The left-wing American journalist Lincoln
Steffens, after a
three-week visit to the new Soviet state in March 1919, famously
proclaimed, “I
have seen the future and it works.”
However, on my recent visit to the model
Polish Communist
city of Nowa Huta, created after the Second World War, I can
confidently
declare that I have seen the city where, in eastern Europe,
Communism died.
Funded by the Soviet Union, Nowa Huta,
located some six
miles east of Krakow, was meant to become the antithesis of the
former royal
capital, with its medieval and bourgeois past.

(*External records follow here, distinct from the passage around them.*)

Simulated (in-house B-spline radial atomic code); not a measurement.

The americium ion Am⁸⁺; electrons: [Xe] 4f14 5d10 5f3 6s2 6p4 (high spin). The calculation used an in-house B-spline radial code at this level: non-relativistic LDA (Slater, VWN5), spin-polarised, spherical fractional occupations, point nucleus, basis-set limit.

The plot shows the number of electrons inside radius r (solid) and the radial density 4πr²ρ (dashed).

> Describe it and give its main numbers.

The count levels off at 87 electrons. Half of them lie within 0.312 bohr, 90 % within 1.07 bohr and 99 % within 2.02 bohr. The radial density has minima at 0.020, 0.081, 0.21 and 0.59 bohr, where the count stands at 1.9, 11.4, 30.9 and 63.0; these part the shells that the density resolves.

It would be designed in the style known as
socialist
realism, and its architecture would become one of which the new
proletarian
Poland would be proud. It would provide a showcase to the world.
Construction was part of the six-year plan,
from1950 to1955,
which stated that the condition for “building the foundation of
socialism” was
primarily the rapid industrialisation of the country.
Therefore, metallurgy and machine industry
were to be
expanded, which in turn allowed the development of the armaments
industry,
essential in case of war.
Work on the city began in 1949. Built in the
shape of a
semi-circle, alongside the stupendous steel works where its
citizens would
work, it was the pride of the new Communist Poland.
In time, the socialist town centre was
surrounded by more
estates which reflected the country’s evolving socialist
architecture.
The steel mill, named for Vladimir Lenin, the
founder of the
Soviet Union, accounted for about half of the nation’s iron and
steel output,
and the dormitory suburb grew to house more than 200,000 people.
It began operations in 1954 and in its heyday
in the 1970s
the plant employed almost 40,000 people and annually produced
almost seven
million tons of steel. The city lived in the shadow of the
plant.
In the 1980s, it was one of the most
important centres of
anticommunist resistance, with numerous strikes and street
demonstrations
taking place in Nowa Huta under the auspices of the Solidarnosc
trade union
movement.
The steelworks would be scaled back after the
fall of
Communism, and in 2005 it was sold to the multinational company
ArcelorMittal,
the world’s largest steel producer. Today it employs just 3,000
people.
A short streetcar ride from Krakow takes a
visitor to Nowa
Huta’s Plac Centralny. From 1973 to 1989 an enormous statue of
Lenin, erected
to commemorate the centenary of his birth, towered over it.
It was often vandalized, even including an
attempt to blow
it up in 1979, and it was finally dismantled and sold to a
Swedish buyer
following the end of Communist rule in Poland.
But, to heap irony upon irony, the square
over which Lenin
once ideologically presided was renamed for the late U.S.
President Ronald
Reagan in 2004.
The Poles have not forgotten that when the
Communist
government declared martial law and outlawed Solidarnosc in
October 1982,
Reagan responded with a speech to the American people that ended
with the words
“Let Poland be Poland.”
Streets formerly named after Lenin and the
Cuban Revolution
have also been renamed, to honor Pope John Paul II and the
Polish general
Wladyslaw Anders, among others.
On Al. Jana Pawla II, the former Kino
Swiatowid cinema,
another exemplar of the socialist style, today houses the Museum
of Poland
Under the Communist Regime, opened in 2008.
Its main originators and creators were
Krystyna
Zachwatowicz, chair of the Programme Board, and the film
director Andrzej
Wajda.
At the entrance is a sculpture called
“Stalin’s Boots,” a
replica of the boots from a 26-foot-tall statue of Stalin that
was torn down
during the Hungarian Revolution of 1956.
Dedicated to Polish history between 1944 and
1989, the
museum recounts the story of everyday life in the former Polish
People’s
Republic.
The “Nuclear Threat: Shelters of Nowa Huta”
exhibit is
fascinating, as a visitor learns about the intricate plans the
city, and the
rest of Poland, had for dealing with a potential nuclear attack
during the Cold
War years.
The Communist authorities heightened these
fears of nuclear
war as it allowed them to justify the actions of the secret
police and other
repressive organs of the state.
Due north of the Ronald Reagan Plac
Centralny, on Os.
Sloneczne, off the wide Al. Roz, sits the small but very
informative Museum of
Nowa Huta, created in 2005.
The museum is located on the ground floor of
a four-story
apartment building. Rotating exhibits explore the area’s history
and
contemporary development.
The utopian dream of the “new Man in the new
City” never
worked, and it turned out to be not the future, but rather the
past, in a
Poland now energetically pursuing the capitalist dream.